There are quite a number classes within ObjectXB, many of which are really "implementation details", and are not part of the user interface per se. Only the most important of the actual interface classes are outlined below. At some stage I might design an external interface for the whole thing (in IDL I suppose), but at the moment there is little or no "packaging" of the classes and features, beyond the class model itself. I also don't currently have any class diagrams available :-(
Basic class that presents and asserts the model (schema), manages connections and threads (independently - see below), oversees the transaction processing model, and provides introspective capabilities to the application for the schema.
In both single and multi-thread modes, the current database object is always to be obtained vir the "db()" function. The actual class of the db() object to be instantiated within the thread can be configured by first calling the setdbClass() function.
The database class also provides (optional) enforcement of maximum concurrent user-limits (licenses) irrespective of whether multi-threaded mode or the (more conventional) multi-user implementations (or both) are being deployed.

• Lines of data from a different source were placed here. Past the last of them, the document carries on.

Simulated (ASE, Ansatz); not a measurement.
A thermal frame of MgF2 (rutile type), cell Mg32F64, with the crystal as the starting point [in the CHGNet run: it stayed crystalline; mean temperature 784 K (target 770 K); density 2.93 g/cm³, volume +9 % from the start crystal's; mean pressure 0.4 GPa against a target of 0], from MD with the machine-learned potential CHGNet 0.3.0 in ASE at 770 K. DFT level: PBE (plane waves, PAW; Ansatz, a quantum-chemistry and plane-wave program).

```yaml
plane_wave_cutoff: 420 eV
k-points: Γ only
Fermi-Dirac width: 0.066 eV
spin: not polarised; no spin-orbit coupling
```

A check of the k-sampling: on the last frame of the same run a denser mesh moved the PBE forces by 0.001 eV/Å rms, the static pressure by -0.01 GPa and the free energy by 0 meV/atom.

Various other features are provided for, including automatic updating of physical table schemas to match those specified by the program, audit logging and failsafe recovery, error reporting and logging, data encryption, exclusive access controls, database duplication, a data replication protocol, backup/restore functionality, and briefcase (offline access) functionality. Note that some of these features are still somewhat "experimental", and are not (yet) tested in the Unit Test program.
In multi-threaded mode, each thread implements a separate connection to the database in the form of an instance of the current database class which incorporates the current thread by multiple inheritance. I experimented with idea of allowing the thread to *contain* a database object, but found the multiple inheritance model more functional and conceptually cleaner. Each thread can be associated with a separate user (remote connections, WTS, Citrix, NT Server, ..)
Multi-threaded programming is very difficult I find, and much attention needs to be paid to detail. I have a separate document I am currently working about the threading model, with an example implementation (from when it was designed).
ObjectXB abstracts out the concept of the physical database driver, and delegates it to a DataBaseEngine object. At the time of writing, the only implemented DBEs are an interface to the ALASKA FOXCDX DBE, and an In-memory Array-based table implementation (see the "ArrayDBE", "ArrayDBO" and "aTable" classes), which are used to support the updatable query concept.
All DBEs ultimately inherit from an abstract "DBEInterface" class. The current implementation provides an interim specialisation of this class called DBFDBE representing all DBF style database engines. This then is further specialised to the (concrete) FOXCDX class.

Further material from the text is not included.